Attack on Jagan, blame game and AP’s hoi polloi
In war and politics, offence is the best form of defence. But if both the sides use the same strategy? The high-voltage drama that unfolded in Andhra Pradesh after the attack on YSRCP chief YS Jagan Mohan Reddy seems to belong to this genre.
Both the TDP and the YSRC fought with each other like unyielding rams in a ring and the embers are still smouldering. No one knows if the attack on Jagan Mohan Reddy was deliberate or an act intended to help the YSRCP leader to gain sympathy ahead of elections.
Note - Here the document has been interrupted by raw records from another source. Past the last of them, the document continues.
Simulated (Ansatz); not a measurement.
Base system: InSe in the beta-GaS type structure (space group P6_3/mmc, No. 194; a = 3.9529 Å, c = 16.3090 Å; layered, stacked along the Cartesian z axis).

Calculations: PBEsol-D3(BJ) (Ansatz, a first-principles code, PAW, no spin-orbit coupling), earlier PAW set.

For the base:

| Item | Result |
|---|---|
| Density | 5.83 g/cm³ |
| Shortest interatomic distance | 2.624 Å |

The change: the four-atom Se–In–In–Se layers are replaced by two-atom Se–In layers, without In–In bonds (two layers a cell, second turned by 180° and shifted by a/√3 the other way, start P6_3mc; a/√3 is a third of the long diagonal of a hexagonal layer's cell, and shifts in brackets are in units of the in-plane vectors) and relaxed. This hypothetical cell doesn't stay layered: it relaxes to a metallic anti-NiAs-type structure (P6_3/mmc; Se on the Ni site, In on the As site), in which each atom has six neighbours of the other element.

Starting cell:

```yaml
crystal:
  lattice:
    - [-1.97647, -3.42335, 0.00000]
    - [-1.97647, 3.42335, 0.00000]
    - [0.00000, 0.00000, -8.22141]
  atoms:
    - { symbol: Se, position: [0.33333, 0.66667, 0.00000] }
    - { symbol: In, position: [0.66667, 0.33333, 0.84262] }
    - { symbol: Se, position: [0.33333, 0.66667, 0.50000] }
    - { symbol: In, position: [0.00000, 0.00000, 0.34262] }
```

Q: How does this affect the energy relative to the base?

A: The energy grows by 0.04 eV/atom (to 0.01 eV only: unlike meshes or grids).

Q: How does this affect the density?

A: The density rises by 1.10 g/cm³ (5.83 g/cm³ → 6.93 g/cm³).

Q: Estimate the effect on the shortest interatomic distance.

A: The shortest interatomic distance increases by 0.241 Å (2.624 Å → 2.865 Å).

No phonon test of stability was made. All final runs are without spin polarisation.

But the incident proved beyond all doubts, the despicable depths of depravity, to which both sides could descend, in attempting to take the sting out of each other’s argument. They exhausted all their lung power in trying to project the other as personification of evil. The war of words is still raging and looks like it will continue in future too.
Whether the attack on Jagan Mohan Reddy was genuine or not, it has definitely galvanised both the sides into making high-octane insurrections into each other’s territories.
They, hitherto, were limited to making predicable rapier thrusts, a Pavlovian reflex action, to what the other side had said or was going to say. The incident also has made both the sides imagine things that would happen in the next few months which, is a new phase in electioneering for sure.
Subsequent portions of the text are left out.